Our lives are guided by expectations and by our knowledge so it’s important look at our ideas and see how good they are.
Our idea come in many forms. From the thoughts in our head to those we capture in images, words. The codified knowledge we find in science, art, philosophy, religion. They are the maps and models that surround us.
It’s here, the relationship between our ideas and reality, and our relationship to our ideas that problems arise, and where we suffer.
It was a Polish-American Alfred Korzybski who popularised the term that the ‘map is not the territory’, the concept, the image is not the thing. But what does this mean?
Like René Magritte and his painting, The Treachery of Images. ‘This is not a pipe’ is correct. It’s not a pipe, it’s a representation of a pipe. (Just as what you see on this screen is too).
Another example is the One and Three Chairs exhibit by the artist Joseph Kosuth. The exhibit had a real chair, a photo of a chair and a dictionary definition of a chair.
They the same yet different? Because the photo and the definition are about a chair, but they’re not the chair itself. This may seem trivial, but its a key point to understand.
Our representations, whether thoughts, words or diagrams point to real things, but the are not the things themselves or are not equal to them.
It’s contrary to the belief of Naive Realsim, That our senses or ideas give us the objects as they truly are. A direct in interrupted perception of objects. This idea is also called as direct realism, common sense realism, or perceptual realism. It hold to the idea there is an objective reality we have direct unaltered access too.
Concepts label reality
It’s related to him though experiment of the ‘Ship of Theseus.’ Imagine a ship, then start to replace the parts one by one. After each replacement, is the ship still the Ship of Theseus?
‘If it is supposed that the famous ship sailed by the hero Theseus in a great battle was kept in a harbour as a museum piece, and as the years went by some of the wooden parts began to rot and were replaced by new ones; then, after a century or so, every part had been replaced. The question then is if the “restored” ship is still the same object as the original.’FROM WIKIPEDIA
If all the parts have been replaced is it still the same ship? What this shows is there’s a difference between the reality which changes, and the identity we give it, which often persists.
The Ship of Theseus is related to the Sorites Paradox or the Paradox of the heap. If you remove the grains of sand, one by one, when does it no longer constitute a heap?
If you destroy the altimeter of a plane, does the plane fall out of the sky? If I burn a map of London, does London burn?
It’s called Mereology and is about the relationship of parts to the whole. It is also about identity, what that means and how it works.
The key points is our ideas about reality are not reality but abstractions of reality. you might called it the Pixelation of reality. A pixelated image is simpler than the reality it depicts.
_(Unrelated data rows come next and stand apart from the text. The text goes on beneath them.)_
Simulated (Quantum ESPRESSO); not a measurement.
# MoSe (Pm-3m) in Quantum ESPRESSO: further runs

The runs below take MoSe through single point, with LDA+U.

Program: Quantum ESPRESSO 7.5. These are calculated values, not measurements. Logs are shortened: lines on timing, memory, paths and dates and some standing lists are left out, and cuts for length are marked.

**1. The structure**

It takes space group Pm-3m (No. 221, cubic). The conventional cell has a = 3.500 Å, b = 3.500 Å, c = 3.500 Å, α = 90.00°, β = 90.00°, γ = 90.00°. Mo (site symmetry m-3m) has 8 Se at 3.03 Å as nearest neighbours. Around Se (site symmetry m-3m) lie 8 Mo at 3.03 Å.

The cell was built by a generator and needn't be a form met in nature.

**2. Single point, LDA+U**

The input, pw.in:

The issue here is when you simplify reality, errors can creep in, like compression artefacts in a digital image.
Our minds have to cut corners and use heuristics. We mistake the simple ideas and models to represent reality.
Language is not a set of things but a collection of boundaries. In language, words have definitions, and definitions are boundaries. We label a cat a cat because we can point out features that it’s not a dog.
A closer examination shows where these boundaries are.
But it gets complicated when you l closer. Is a cat still a cat if it loses one leg? Are you still you if you lose a leg?
We agree upon boundaries; they’re a consensus about what a cat is.
It’s what forms language, its structure and rules, but there are different ways we describe reality, different paces to put these rules.
For example, there is a UK system, a EU system, a US system, and others for shoe sizes.
If I were to ask what’s the size of a shoe, I could get different answers. But to ask ‘which one is truth?’ would be a meaningless question. Each one chops the reality up into different sections?
The critical point to take away here is our idea even the very thoughts we have are not reality but a mental image that’s simpler than reality.
Think of a cat, its shape or form, now think of its colour; now try to imagine every follicle of fur and muscle. It can’t be done; we can’t hold all that in our minds. The image/definition of a cat is a superficial concept of a real cat.
Think of timezones on an atlas, yet looking at the earth from orbit, where do you see these zones or political boundaries of countries? There is none.
We take this interconnected reality and chop it up into pieces. Then we mistakenly think the artificial chopped map is the original reality. This is naïve realism. The truth is the Map is but a simplified abstraction of reality not reality itself. The map point towards reality but doesn’t encompass or define it.
Our minds have limits, so we have to simplify. The big problem occurs when we forget this truth, when we forget our maps are not the territory. It can lead to the mistake of Hypostasis, of thinking our maps are reality, our ideas are accurate. Grasping for the basis or bedrock to existence, when there’s no evidence there is.